Monday, August 20, 2012
If I Had a Sight & Sound Film Ballot: Damian Arlyn's Top 10 Films of All Time
Before proceeding with this post, a quick mea culpa is in order. In spite of declaring my desire to write more for this blog, it has been almost half a year since I last posted anything and I can offer no excuse other than to admit that I've had difficulty finding the motivation. When I was contributing pieces to the blog of my friend Ed Copeland (who, for health reasons, recently decided to take a more solely hands-on approach to managing his site), I had deadlines to help compel me to write something. Anything. When that went away, much of the drive to write went with it. At any rate, for those few individuals who may follow this blog, I apologize. Fortunately, a recent event has incited my passion and enthusiasm for discussing film once more and has provoked me to compose the following piece. Hopefully I can be disciplined enough to maintain a real presence online once again.

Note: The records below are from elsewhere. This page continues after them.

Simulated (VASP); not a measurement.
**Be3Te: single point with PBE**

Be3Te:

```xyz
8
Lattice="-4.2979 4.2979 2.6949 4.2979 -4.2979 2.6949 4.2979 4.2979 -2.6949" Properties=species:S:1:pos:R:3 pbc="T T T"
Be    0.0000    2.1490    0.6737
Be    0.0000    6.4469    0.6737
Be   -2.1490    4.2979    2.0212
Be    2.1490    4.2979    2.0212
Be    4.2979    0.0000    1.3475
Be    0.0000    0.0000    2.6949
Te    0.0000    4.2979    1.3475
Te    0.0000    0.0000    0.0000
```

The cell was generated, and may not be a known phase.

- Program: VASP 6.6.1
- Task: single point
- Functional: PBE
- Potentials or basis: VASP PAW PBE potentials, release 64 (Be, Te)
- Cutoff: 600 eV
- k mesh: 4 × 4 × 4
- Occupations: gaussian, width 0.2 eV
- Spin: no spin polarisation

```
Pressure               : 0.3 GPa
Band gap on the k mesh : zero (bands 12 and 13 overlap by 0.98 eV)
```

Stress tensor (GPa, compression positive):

Now, to the task at hand. Although there are innumerable top 10 lists out there, any real film-lover knows that the one published every ten years by the British Film Institute's Sight & Sound magazine is considered THE top 10 list. Over a thousand prominent critics and filmmakers are asked to submit their picks for the "greatest films ever made" and the results are always interesting. The most recent list, however, incited some debate and has even sparked a series of articles at The House Next Door wherein writers who did not participate in the official poll have submitted their own personal top 10 lists. Several of my film-blogging friends have contributed and I have enjoyed their lists immensely, although I have also been somewhat envious because, to put it in childish terms, I wanted to "play" too. Then I remembered that I had a blog. So, I have decided to publish my own list here at CINEMEMORIES.
The following titles are arranged chronologically and they come, of course, with the usual disclaimers: it is not necessarily a list of "favorites" (as there are many films I truly love but did not include) nor even a definitive "best" list (as there are some films that I would consider in many senses superior to a few of these, yet I chose not to include those either) and it could change tomorrow blah blah blah. What I can say unashamedly is that each of these films is not only of great significance to me personally, but is also worthwhile for anyone to see... for each title deserves, if nothing else, to at least be part of the dialogue as to what the "greatest films of all time" are.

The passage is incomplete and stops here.